Will Everybody Please Quit Pretending to Be Shocked?
When oil pipeline promoter Roger Tamraz laughed off the $300,000 contribution that so scandalized the Senate by saying, "next time, I should give $600,000," he wasn't the only one with a case of the giggles. Nor is Al Gore the only droll wit with his "no controlling legal authority" line.
Washington insiders know you can cut the irony in the current campaign finance scandal with a $5,000-a-plate dinner knife.
Will everybody please quit pretending to be shocked over what big money has done to political ethics? I've been in rooms where future presidents, senators and governors scheme of glory and the conversation goes something like this:
Future President: How do I keep Senator Sprocket and Governor Beanbag from challenging me in a primary?
Pollster: Raise more money than anyone else, of course. You should hire this guy I work with who can line up all the big donors in Chicago, LA, and New York. He'll charge you 15 percent of what he raises.
Media consultant: Do you know Senator Marzipan? He's a client of mine, and you should keep him posted on what you're doing. Have a reception at the Convention in his honor. Some of his biggest donors will be there. I can make a call.

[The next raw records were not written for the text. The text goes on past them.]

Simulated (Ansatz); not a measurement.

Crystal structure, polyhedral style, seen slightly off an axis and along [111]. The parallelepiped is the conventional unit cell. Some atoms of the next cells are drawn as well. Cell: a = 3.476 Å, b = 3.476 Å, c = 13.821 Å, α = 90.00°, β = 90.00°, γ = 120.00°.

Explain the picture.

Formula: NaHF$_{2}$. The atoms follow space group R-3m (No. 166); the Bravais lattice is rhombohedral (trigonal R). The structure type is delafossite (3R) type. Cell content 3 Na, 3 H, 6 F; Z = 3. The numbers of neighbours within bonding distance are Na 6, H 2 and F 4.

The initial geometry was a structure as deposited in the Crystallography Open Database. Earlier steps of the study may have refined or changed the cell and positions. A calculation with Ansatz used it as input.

Fund-Raising Consultant: Alec Baldwin will do an event, but only in the Hamptons, and we can't mention a price on the invitation. He thinks that's tacky. After that we should do two or three big-ticket dinners and a bunch of smaller events between now and the summer.
Future President: Fine. Good. Whatever. I want to raise so much money that their biggest money guys all tell them to think twice about making a race.